A portrait lives in the details. Not just the lighting or the lens, but the crease in your collar, the line of your beard, the state of your hands in frame. I have made portraits long enough to know that the difference between a good image and a great one is almost never technical.
It is the small things. The things people forget until the camera is up.
What you wear matters more than you think.
Solid colors read better on camera than busy patterns. A well-fitted jacket or blazer immediately communicates authority. Avoid anything with logos or graphics unless it is central to your identity. What you wear should support you, not compete with you for attention in the frame.
If you are doing a headshot for professional use, wear what you would wear to the most important meeting of your year. Not what you wear every day. Not what is comfortable. What communicates who you are at your best.
Grooming is part of the session.
Get a haircut three to five days before your session. Fresh enough to look clean, rested enough that it does not look brand new. If you color your hair, time your appointment so the color is at its best, not freshly processed and not showing significant grow-out.

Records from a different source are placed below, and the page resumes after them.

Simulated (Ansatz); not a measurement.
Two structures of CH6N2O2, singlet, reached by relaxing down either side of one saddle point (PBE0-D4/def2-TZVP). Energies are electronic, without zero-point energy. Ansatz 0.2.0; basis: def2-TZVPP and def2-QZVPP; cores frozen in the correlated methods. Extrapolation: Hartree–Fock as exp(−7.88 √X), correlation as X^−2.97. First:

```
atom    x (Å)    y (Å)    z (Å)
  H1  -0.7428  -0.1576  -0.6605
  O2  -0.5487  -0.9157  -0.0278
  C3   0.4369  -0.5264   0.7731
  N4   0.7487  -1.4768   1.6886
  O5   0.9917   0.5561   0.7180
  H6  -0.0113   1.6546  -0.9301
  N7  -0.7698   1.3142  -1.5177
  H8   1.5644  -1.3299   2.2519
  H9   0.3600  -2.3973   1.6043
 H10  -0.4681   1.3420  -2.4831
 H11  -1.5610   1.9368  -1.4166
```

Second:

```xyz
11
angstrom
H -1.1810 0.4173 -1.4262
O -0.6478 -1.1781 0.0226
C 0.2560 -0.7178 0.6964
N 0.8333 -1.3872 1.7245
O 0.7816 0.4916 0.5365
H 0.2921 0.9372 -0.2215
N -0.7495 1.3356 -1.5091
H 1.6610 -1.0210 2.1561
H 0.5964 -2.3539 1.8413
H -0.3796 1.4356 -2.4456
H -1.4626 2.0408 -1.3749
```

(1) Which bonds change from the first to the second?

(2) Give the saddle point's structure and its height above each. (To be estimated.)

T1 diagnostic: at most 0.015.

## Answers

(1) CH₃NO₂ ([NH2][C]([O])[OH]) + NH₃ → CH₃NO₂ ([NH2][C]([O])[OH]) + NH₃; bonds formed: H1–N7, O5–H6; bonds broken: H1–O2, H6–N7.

For men: shape your beard or go clean. In-between is the enemy. A well-defined beard reads as intentional. Three days of growth with no definition reads as unprepared.
For everyone: moisturize. Camera lighting is unforgiving on dry skin, especially in Columbus winters. Start the week before your session, not the morning of.
Your hands are always in the frame.
Even when they are not. How you hold yourself, where your hands land, whether your shoulders are carrying tension — all of it shows up. Before your session, do something that relaxes you. A walk. Music. Whatever brings your body back to neutral.
I always give direction during the session. But the people who come in already settled are the ones who get the best frames in the first ten minutes rather than the last ten.
Rest is non-negotiable.
Sleep the night before. Hydrate the morning of. Skip the alcohol the night before if you can. Your eyes will tell on you. The camera will too.
None of this is about vanity. It is about showing up as the version of yourself you want documented. A portrait is a record. Make sure the record is accurate.